John Lennon was photographed signing an autograph for his murderer, Mark David Chapman, just hours before his death.
The entrance to the Dakota, where John Lennon was shot
John Lennon was gunned down here at the entrance of the Dakota in New York City 40 years ago on December 8, 1980.
The shooter was a 26-year-old disillusioned Beatles fan named Mark David Chapman, who had been planning the murder for three months.
On December 6th, 1980 he flew from his home in Hawaii to New York.
On December 8th, he spent most of the day waiting near the entrance of the Dakota.
He had met Lennon’s 5-year-old son Sean, who was out on a walk with the housekeeper, and shook his hand.
Later in the afternoon, Lennon left the building for a recording session. Chapman stopped him, asking him to sign a copy of the album Double Fantasy.
This moment of John Lennon signing his final autograph for the man who would kill him a few hours later, was captured on film by photographer Paul Goresh.
John Lennon signs an album for his killer just hours before he was gunned down. Photo by Paul Goresh.
Chapman was still waiting when Lennon returned home that night.
The musician was walking through the large arched doorway to go inside the building when Chapman opened fire from the street.
He shot Lennon four times in the back, then stood at the scene as Lennon died, reading J.D. Salinger’s Catcher in the Rye until police arrived and arrested him.
Inside the book, he had inscribed the words “This is my statement” and signed it “Holden Caulfield,” the name of the protagonist and narrator of the story.
Chapman told authorities he murdered John Lennon because he was angered by the feeling that Lennon was “phony,” a man who preached “imagine no possessions” but had accumulated millions.
He also said he was upset by Lennon’s statement that the Beatles were more popular than Jesus.
But mostly, Chapman just wanted notoriety for killing someone famous.
He had considered killing other celebrities, including Johnny Carson, Elizabeth Taylor, Jacqueline Kennedy Onassis and Ronald Reagan. He settled on John Lennon because he was more accessible.
“I made a horrible decision to end another human being’s life, for reasons of selfishness,” Chapman told a parole board in 2010. “I felt that by killing John Lennon I would become somebody and instead of that I became a murderer, and murderers are not somebodies.”

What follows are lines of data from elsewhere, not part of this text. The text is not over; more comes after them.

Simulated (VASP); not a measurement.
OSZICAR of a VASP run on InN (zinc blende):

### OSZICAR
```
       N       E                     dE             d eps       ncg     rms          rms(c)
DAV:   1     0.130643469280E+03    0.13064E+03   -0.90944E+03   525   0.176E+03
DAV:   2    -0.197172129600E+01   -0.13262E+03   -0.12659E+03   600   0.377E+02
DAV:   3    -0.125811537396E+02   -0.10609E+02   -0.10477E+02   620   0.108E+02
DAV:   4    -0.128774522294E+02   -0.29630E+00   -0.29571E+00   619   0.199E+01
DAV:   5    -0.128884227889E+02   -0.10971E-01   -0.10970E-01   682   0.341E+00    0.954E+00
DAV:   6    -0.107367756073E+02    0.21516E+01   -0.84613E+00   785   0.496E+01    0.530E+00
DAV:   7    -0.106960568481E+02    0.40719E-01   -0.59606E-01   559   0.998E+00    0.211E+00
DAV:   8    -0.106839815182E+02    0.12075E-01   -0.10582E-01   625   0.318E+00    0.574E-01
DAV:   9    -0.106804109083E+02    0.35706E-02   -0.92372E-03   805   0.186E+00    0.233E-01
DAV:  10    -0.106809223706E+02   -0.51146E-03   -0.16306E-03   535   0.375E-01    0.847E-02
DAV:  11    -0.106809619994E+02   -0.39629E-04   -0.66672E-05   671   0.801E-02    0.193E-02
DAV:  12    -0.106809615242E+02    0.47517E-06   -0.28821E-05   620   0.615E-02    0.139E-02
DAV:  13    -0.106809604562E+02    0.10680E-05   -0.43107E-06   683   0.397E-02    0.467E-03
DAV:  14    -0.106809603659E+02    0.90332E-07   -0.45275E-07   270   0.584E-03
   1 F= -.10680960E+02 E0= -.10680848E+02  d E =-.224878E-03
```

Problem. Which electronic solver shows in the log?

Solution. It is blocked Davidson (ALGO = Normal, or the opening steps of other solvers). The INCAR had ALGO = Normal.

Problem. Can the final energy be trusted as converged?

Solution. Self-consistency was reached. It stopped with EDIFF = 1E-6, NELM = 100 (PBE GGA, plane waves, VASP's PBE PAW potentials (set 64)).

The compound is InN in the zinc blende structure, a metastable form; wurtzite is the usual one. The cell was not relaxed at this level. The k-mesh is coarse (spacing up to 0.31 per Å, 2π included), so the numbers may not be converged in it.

Chapman became eligible for parole in 2000, and has since been denied 11 times.
Strawberry Fields “Imagine” memorial for John Lennon in Central Park
I’ve never been a fan of John Lennon or the Beatles, but standing where his life ended during my trip to New York in 2012 was an incredibly sad and profound experience.
Here, the world lost a powerful artist, a sonic shaman. Someone who could truly move the world.